April 25, 2010

EASTER IV (C)

My sheep hear my voice; I know them, & they follow me. – John 10: 27



Because we have heard the Easter message so often, it doesn’t seem to affect us much anymore. Perhaps a more modern version of the story of our redemption would help us here. It has been around awhile, so you may have heard it before.

Early before dawn one Friday morning, I noticed a young man, handsome & strong, walking down the alleys of our city. He was pulling an old cart filled with clothes both bright & new, & he was calling in a clear voice, “Rags! Rags! New rags for old! I’ll take your tired rags!”

Now this is a wonder, I thought to myself, for the man stood six feet four, & his arms were like tree limbs, hard & muscular. Could he find no better job than this, to be a ragman in the inner city? I followed him. My curiosity drove me, & I wasn’t disappointed.

Soon the ragman saw a woman sitting on her back porch. She was sobbing into a handkerchief, sighing & shedding a thousand tears. Her shoulders shook, her heart was breaking. The ragman stopped his cart. Quietly, he walked to the woman, stepping around the tin cans, dead toys & Pampers.

“Give me your rag,” he said so gently, “& I’ll give you another.” He slipped the handkerchief from her eyes, She looked up & he laid across her palm a linen cloth so clean & new that it shone. She blinked from the gift to the giver.

Then, as he began to pull his cart again, the Ragman did a strange thing. He put her stained handkerchief to his own face & then he began to weep, to sob as grievously as she had done, his shoulders shaking. Yet she was left without a tear. This is a wonder, I breathed to myself, & I followed the sobbing Ragman like a child who cannot turn away from mystery.

“Rags! Rags! New rags for old!” In a little while, when the sky showed grey behind the rooftops, the Ragman came upon a girl whose head was wrapped in a bandage, whose eyes were empty. A single line of blood ran down her cheek. Now the Ragman looked upon this child with pity, & he drew a lovely yellow bonnet from his cart. “Give me your rags,” he said, tracing his own line on her cheek, “& I’ll give you mine.”

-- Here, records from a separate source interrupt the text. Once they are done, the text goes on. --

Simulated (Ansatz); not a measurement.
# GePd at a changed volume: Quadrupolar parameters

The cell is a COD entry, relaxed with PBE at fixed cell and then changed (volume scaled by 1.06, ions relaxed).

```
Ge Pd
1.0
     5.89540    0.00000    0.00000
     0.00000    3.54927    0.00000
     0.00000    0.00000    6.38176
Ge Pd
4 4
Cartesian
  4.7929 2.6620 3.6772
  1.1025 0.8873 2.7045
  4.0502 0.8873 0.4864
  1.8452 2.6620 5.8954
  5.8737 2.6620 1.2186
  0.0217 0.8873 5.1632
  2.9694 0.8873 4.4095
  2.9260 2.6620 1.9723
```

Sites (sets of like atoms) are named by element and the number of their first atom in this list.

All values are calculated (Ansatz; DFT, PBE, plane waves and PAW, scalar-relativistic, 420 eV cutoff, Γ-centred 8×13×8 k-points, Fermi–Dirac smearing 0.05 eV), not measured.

The child could only gaze at him while he loosened the bandage, removed it, & tied it to his own head. The bonnet he set on hers, & I gasped at what I saw: for with the bandage went the wound! Against his brow ran a darker, more substantial blood – his own!

“Rags! Rags! I take old rags!” cried the sobbing, bleeding, strong Ragman. The Ragman seemed more & more now to hurry. “Are you going to work?” he asked a man leaning against a telephone pole. The man shook his head. The Ragman pressed him. “Do you have a job?” “Are you crazy?” sneered the other. He pulled away from the pole, revealing the right sleeve of his jacket – flat, the cuff stuffed into the pocket. He had no arm. “So,” said the Ragman with quiet authority in his voice, “give me your jacket, & I’ll give you mine.”

The one-armed man took off his jacket. So did the Ragman, & I trembled at what I saw: for the Ragman’s arm stayed in the sleeve, & when the other put it on, he had two good arms, think as tree limbs, but the Ragman has only one. “Go to work,” he said.

After that he found a drunk, lying unconscious beneath a blanket, an old man, hunched & sick. He took the blanket & wrapped it around himself, but for the drunk he left new clothes.

And now I had to run to keep up with the Ragman, though he was weeping uncontrollably & bleeding freely at the forehead, pulling the cart with one arm & stumbling for drunkenness, falling again & again, exhausted, old & sick – yet he went with terrible speed until he came to the limits of the city & then rushed beyond.

He finally came to a landfill & the garbage pits. He climbed a hill & with tormented labor he cleared a little space on that hill. Then he sighed, lay down, & pillowed his head on a handkerchief & a jacket. He covered his bones with the blanket, & then he died. I sobbed myself to sleep.

I did not know that I slept through Friday night & Saturday & its night too. On Sunday I was awakened by a violent light. I blinked & I looked & I saw the last & first wonder of all. There was the Ragman folding the blanket, a scar on his forehead, but alive & healthy! There was no sign of sorrow or age, & all the rags he had gathered shined for cleanliness. I lowered my head & trembling for all that I had seen, I walked to the Ragman, told him my name with shame, for I was a sorry figure next to him. Then I stripped myself of everything & I said to him with yearning in my voice, “Dress me. Make me new again!” He dressed me & put new rags on me, & I am a wonder beside him. The Ragman! The Ragman! The risen Christ! AMEN!